Sunday, April 8, 2012

Key Lime Pie With A Pretzel Crust

1 cup, plus 2 Tbs very finely ground salted pretzel crumbs
3 Tbs sugar
7 Tbs butter, melted
4 large egg yolks
2 14oz cans sweetened condensed milk
3/4 cup key lime juice
3 Tbs lime juice (the juice of 1 lime)
zest of 1 lime (about 2 tsp)

1) Preheat the oven to 350F. Lightly grease a 9-inch pie pan with non-stick baking spray.
2) Crush the pretzels until very fine; processing in a food processor for about 30 seconds works well.
3) Add the sugar and melted butter, mixing to combine; you can do this right in the food processor. Press the mixture into the bottom and up the sides of the prepared pan. Pour pie weights in, to maintain the shape of the crust.
4) Bake for 8 to 10 minutes, until the crust has firmed up. Remove the pie weights.
5) Meanwhile, in a large bowl, whisk together the egg yolks and condensed milk.
6) Add the lime juices and zest. Mix well, though the mixture should thicken almost immediately.
7) Pour into the crust and smooth with a spatula.
8) Bake the pie for 28 to 32 minutes, until the filling is set, with a small spot in the middle still soft-looking. Cool and refrigerate for several hours, or overnight, before serving.
9) To serve, garnish with crumbled pretzels.

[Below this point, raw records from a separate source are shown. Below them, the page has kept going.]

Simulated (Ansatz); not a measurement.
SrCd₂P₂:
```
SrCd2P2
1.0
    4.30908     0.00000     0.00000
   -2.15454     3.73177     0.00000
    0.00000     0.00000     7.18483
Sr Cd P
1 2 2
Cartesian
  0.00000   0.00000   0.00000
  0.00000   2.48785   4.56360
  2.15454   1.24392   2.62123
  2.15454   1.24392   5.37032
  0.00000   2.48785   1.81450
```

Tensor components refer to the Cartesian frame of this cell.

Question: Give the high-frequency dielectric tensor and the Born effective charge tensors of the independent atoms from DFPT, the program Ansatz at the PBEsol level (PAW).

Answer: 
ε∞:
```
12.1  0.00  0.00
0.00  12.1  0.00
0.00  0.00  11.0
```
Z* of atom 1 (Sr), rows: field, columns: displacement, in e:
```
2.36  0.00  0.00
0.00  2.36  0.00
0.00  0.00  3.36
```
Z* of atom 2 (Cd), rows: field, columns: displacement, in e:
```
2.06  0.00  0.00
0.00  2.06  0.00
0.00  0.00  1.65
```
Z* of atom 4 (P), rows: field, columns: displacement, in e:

Review: I used unsalted pretzels, as I feared the crust would be too salty otherwise. I did sprinkle the crust with a bit of salt before tossing it into the oven to bake. I was super excited to make this, as I don't usually include zest in recipes because it's a waste of a lime. However, this recipe actually used the juice from said lime, so I pulled out my microplane and zested away. Nothing was wasted and I got to do something a little fancy! Everyone raved about the pie. The consistency was great all the way through and the flavor was a bit on the tangy side. I wonder if leaving out the regular lime juice and subbing in extra key lime juice would have made it less tangy.